Comment by mrits
17 hours ago
Author should ask AI to write a small app with 100% code coverage that breaks in every path except what is covered in the tests.
17 hours ago
Author should ask AI to write a small app with 100% code coverage that breaks in every path except what is covered in the tests.
Example output if anyone else is curious:
this doesn't seem like a very useful test...? i'm more interested in the failure modes when input != 42, what happens when i pass NaN to that etc...
jmo, but tests should be a chance to improve the implementation of functions not just one-off "write and forget" confirmations of the happy path only... automating all that just short-circuits that whole process... but maybe i'm missing something.
I never claim that 100% coverage has anything to do with code breaking. The only claim made is that anything less than 100% does guarantee that some piece of code is not automatically exercised, which we don't allow.
It's a footnote on the post, but I expand on this with:
> I never claim that 100% coverage has anything to do with code breaking.
But what I care about is code breaking (or rather, it not breaking). I'd rather put effort into ensuring my test suite does provide a useful benefit in that regard, rather than measure an arbitrary target which is not a good measure of that.
I feel this comment is lost on those who have never achieved it and gave up along the journey.

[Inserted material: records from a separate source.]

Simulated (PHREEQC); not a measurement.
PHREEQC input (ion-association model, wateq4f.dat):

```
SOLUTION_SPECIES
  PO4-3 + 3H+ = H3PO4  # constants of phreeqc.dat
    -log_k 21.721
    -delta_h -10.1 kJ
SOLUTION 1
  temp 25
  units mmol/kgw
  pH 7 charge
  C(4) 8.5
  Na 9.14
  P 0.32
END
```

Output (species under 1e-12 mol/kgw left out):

SimpleCov in ruby has 2 metrics, line coverage and branch coverage. If you really want to be strict, get to 100% branch coverage. This really helps you flesh out all the various scenarios
Brakes in cars here in Germany are integrated with less than 50 % coverage in the final model testing that goes to production.
Seems like even if people could potentially die, industry standards are not really 100% realistic. (Also, redundancy in production is more of a solution than having some failures and recalls, which are solved with money.)